JPMorgan, a major player in investment banking, has sold its shares in Star Entertainment, a prominent Australian casino operator facing intensified scrutiny and regulatory challenges in recent years.
JPMorgan bows out of beleaguered Australian casino giant
JPMorgan has sold its 5.09% stake in the company, as indicated in a filing submitted to the Australian Stock Exchange earlier this month. This represents the latest setback for Star Entertainment, which has endured years of regulatory scrutiny and enforcement actions that have uncovered serious violations, resulting in multiple fines. The company faced a penalty of AU$100 million from the New South Wales Independent Casino Commission for money laundering failures at its Sydney property. Additionally, in October, the regulator imposed a further A$15 million fine for ongoing compliance deficiencies. In the filing signed by Star Secretary Jenni Yuen, Star Entertainment stated that it would not restrict anyone from holding more than a 10% stake in the company, in accordance with current regulatory requirements established by Liquor and Gaming New South Wales and the Queensland Office of Liquor and Gaming.

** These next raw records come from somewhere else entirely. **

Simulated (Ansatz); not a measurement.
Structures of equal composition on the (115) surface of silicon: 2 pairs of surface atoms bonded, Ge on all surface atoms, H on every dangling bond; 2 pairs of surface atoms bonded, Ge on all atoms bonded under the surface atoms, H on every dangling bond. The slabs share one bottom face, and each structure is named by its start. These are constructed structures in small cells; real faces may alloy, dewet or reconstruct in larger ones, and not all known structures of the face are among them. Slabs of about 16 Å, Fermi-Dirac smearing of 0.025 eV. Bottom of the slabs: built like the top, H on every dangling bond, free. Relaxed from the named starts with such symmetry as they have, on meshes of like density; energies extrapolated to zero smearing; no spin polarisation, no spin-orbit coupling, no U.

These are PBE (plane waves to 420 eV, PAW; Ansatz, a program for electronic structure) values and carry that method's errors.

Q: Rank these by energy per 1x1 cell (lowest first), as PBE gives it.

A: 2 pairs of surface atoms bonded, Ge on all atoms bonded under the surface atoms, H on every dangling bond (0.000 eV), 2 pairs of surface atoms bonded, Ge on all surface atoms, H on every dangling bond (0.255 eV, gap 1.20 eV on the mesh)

Star Entertainment shares face continued pressure
Since the beginning of 2023, Star Entertainment’s stock price has been consistently declining, reaching a five-year low of AU$0.1950 per share, down significantly from AU$4 in December 2020. It appears unlikely that the shares will recover anytime soon, as the company continues to face ongoing challenges. Crown Resorts, owned by Blackstone and a larger competitor of Star Entertainment, is also in a challenging position in the Australian casino market. Both companies are grappling with regulatory interventions while also attempting to manage a decline in tourism, which has led to layoffs and operational adjustments.